Microfluidics is a systematic science and technology that is able to accurately manipulate and control small-scale amounts of fluids and particles at micron and submicron dimensions [1]. Microfluidics has many advantages, including (1) the capability to lower the usage of samples and expensive reagents and to separate and detect samples with high sensitivity and resolution; (2) short time for processing and analysing; (3) integrated reference systems with little human involvement, decreasing odds of sample contamination; and (4) small footprints for the analytical platforms, offering potential for point-of-care (POC) applications [2,3,4]. However, in order to accomplish liquid manipulation in small scale, bulky and expensive instruments such as syringe pumps and centrifuges are necessary, which prevent unleashing the unparalleled potential of microfluidic systems. To overcome this restriction, numerous attempts have been made to develop a self-contained microfluidic system, which integrates functional microactuators and control module into a miniaturised system for performing a total analytical process on a microfluidic chip [5,6,7,8]. The concept of a self-contained microfluidic system significantly accelerates the advance of microfluidic-based POC systems and expands its utilisation outside research laboratories.

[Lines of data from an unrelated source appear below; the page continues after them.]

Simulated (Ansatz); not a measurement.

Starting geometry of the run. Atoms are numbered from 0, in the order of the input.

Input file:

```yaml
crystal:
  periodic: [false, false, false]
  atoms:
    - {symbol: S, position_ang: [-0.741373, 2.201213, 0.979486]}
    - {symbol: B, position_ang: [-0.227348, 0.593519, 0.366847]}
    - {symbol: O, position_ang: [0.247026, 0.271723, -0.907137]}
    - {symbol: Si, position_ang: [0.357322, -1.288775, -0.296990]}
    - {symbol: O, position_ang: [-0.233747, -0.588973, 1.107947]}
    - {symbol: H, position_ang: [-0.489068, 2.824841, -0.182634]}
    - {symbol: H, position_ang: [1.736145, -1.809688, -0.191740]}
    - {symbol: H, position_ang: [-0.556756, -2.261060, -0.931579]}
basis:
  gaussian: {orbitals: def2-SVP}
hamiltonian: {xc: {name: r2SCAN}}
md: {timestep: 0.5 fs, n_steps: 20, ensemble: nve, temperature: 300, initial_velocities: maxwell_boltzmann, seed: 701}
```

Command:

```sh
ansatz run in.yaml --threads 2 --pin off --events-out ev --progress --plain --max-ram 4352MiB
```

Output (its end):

Current self-contained microfluidic systems are usually designed for very specific processes, where all manipulators, detection sensors and reactors are specialised for a single application [6]. The format of monolithic chips makes the fabrication process complicated and narrows the available range of applications. Once the platform is constructed, it is expensive and time-consuming to reconfigure or add additional functions. Recent development of rapid prototyping as an alternative method for creating microfluidic devices provides a cost-effective solution to simplify multistep microfabrication in clean room facilities [9,10,11,12]. These new approaches utilise commercially accessible materials and low-cost fabrication equipment outside of the cleanroom, such as laser cutters, plotter cutters and 3D printers, which provides opportunities to quickly reconfigure a self-contained platform at low cost with modularised components. Numerous novel microchannel fabrication methods have been developed, including sandwiched adhesive tapes between two pieces of plastic with access ports to serve as liquid reservoirs [13,14,15], 3D-printed resin chips [16,17,18] and micropumps and micromixers working with magnetorheological elastomers (MRE) [19] .

MRE can be defined as follows: a composite material which is composed of a non-magnetic polymeric matrix and micro-sized ferromagnetic particles [20]. The presence of a controllable magnetic field can modify its mechanical properties. Its unique advantages, including low cost, inexpensive processing, readily tuneable mechanical properties and diverse configurability, offer potential for use in various disciplines, such as automobile engineering and civil engineering [20,21]. By combining the MRE units with microfluidic chips, the fluids flowing in the microchannels can be manipulated by changing magnetic fields. As a result, MRE has been used in microfluidic systems to provide an actuation mechanism for controlling fluid [19], manipulating particles and droplets [22,23] and actuating interconnects [24]. Among the emerging MRE-enabled microfluidic devices, Tang et al. discovered a novel liquid manipulation mechanism using MRE actuators and designed micropumps and a micromixer [19]. Such actuators demonstrate its versatility, providing an alternative to conventional microfluidic pumps and mixers. In addition, by integrating microactuators, a modularised platform can be rapidly built and reconfigured for other purposes. Although this MRE-enabled platform is simple and robust, the requirement of a soft lithography process limits its application in low-resource sites.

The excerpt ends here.